Raleigh-Durham, NC (August 2, 2018) - The Public School Forum of North Carolina, in partnership with Duke Policy Bridge and the Samuel DuBois Cook Center on Social Equity at Duke University, announced today the first in a series of annual summits and convenings focused on race, equity and education in North Carolina under the banner “Color of Education.” (Twitter: #ColorOfEducation). The kick-off event will feature award-winning New York Times Magazine reporter Nikole Hannah-Jones.
“Color of Education: An Evening with Nikole Hannah-Jones”, will be held on Tuesday, October 2nd at 6:00 PM on the campus of Duke University at Penn Pavilion. Tickets for the event are $25 and will be on sale beginning Wednesday, August 8th via the Duke University Box Office web site: https://tickets.duke.edu/online/article/nikolehannahjones18.
Nikole Hannah-Jones is a UNC-Chapel Hill graduate school alumnus and former (Raleigh) News & Observer reporter. She was named a 2017 MacArthur Genius Grant Fellow (one of only 24 people chosen, globally) for “reshaping national conversations around education reform” and for her reporting on racial resegregation in our schools. This is the latest honor in a growing list: she’s won a Peabody, a Polk, and, in 2017, a National Magazine Award for her story on choosing a school for her daughter in a segregated city.
Nikole’s brilliant talks explore the important roles schools play in their communities, how they’re affected by their surrounding neighborhoods, and how seeing race from the lens of education tells a whole new story of inequality in America.
In 2019 and beyond, “Color of Education” will evolve into an annual summit as well as other statewide and regional gatherings, bringing together educators, policymakers, experts and other key stakeholders focused on achieving racial equity and eliminating racial disparities in education.
“Nikole Hannah-Jones is one of the country’s most respected and influential voices on issues of race and education and we’re thrilled to have her kick-off this new phase of our work to address the systemic inequities and barriers facing students of color in North Carolina,” said Keith Poston, President and Executive Director, Public School Forum of North Carolina.

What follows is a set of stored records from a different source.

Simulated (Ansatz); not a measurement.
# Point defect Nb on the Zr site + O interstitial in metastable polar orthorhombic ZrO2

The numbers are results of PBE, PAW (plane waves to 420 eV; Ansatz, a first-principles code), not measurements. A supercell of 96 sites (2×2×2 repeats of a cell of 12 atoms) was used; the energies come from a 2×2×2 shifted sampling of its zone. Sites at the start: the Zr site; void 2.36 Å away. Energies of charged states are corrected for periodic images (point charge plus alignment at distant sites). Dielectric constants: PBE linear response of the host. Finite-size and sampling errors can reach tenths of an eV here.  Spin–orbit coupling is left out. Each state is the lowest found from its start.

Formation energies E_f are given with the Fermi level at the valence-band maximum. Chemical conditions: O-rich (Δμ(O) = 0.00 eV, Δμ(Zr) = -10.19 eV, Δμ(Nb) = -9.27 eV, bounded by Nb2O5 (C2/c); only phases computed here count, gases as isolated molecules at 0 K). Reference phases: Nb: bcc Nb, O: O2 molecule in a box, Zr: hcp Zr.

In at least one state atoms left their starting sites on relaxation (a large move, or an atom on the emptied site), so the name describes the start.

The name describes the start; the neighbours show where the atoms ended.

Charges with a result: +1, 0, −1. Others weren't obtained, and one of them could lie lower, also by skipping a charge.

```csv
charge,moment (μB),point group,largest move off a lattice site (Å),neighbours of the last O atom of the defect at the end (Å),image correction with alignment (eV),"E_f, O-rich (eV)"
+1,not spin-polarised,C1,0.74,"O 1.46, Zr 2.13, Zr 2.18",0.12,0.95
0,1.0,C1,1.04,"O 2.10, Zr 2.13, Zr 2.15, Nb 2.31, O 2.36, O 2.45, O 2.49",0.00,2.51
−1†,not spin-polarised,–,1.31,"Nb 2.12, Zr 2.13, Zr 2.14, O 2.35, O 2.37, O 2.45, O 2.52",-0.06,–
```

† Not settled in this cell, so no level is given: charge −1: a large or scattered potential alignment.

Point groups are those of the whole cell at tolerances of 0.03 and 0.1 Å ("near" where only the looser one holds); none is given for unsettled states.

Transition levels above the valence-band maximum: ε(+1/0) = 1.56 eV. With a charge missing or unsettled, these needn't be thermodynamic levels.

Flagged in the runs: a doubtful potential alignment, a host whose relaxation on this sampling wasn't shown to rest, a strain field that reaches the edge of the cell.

“Nikole Hannah-Jones’ visit to campus is an exciting prelude to the conversations we hope to continue in our Color of Education partnership,” said Frederick Mayer, Director of Duke Policy Bridge at the Sanford School. “We are looking forward to this unique opportunity to engage the Sanford School and broader Duke community around this important issue in our state.”
“We are excited to have Nikole Hannah-Jones kick off the Color of Education convening,” said Professor William A. Darity, Jr, founding director of the Cook Center. “Her work on historical and contemporary barriers to educational equity set the stage for critical conversations about race in North Carolina schools.”
“Through her investigative reporting, Nikole Hannah-Jones delves in to the context of racial disparities in education – particularly through frank examinations of who has access and who is denied access to resources and opportunities,” said Professor Keisha Bentley-Edwards, associate director of research for the Cook Center.
The impact of race in education was a central focus of the Public School Forum’s Study Group XVI: Expanding Education Opportunity in North Carolina. The Committee on Racial Equity’s findings and recommendations were published in October 2016. The committee covered issues such as resegregation, teacher diversity, discipline disparity and lack of access to advanced, more rigorous coursework for students of color.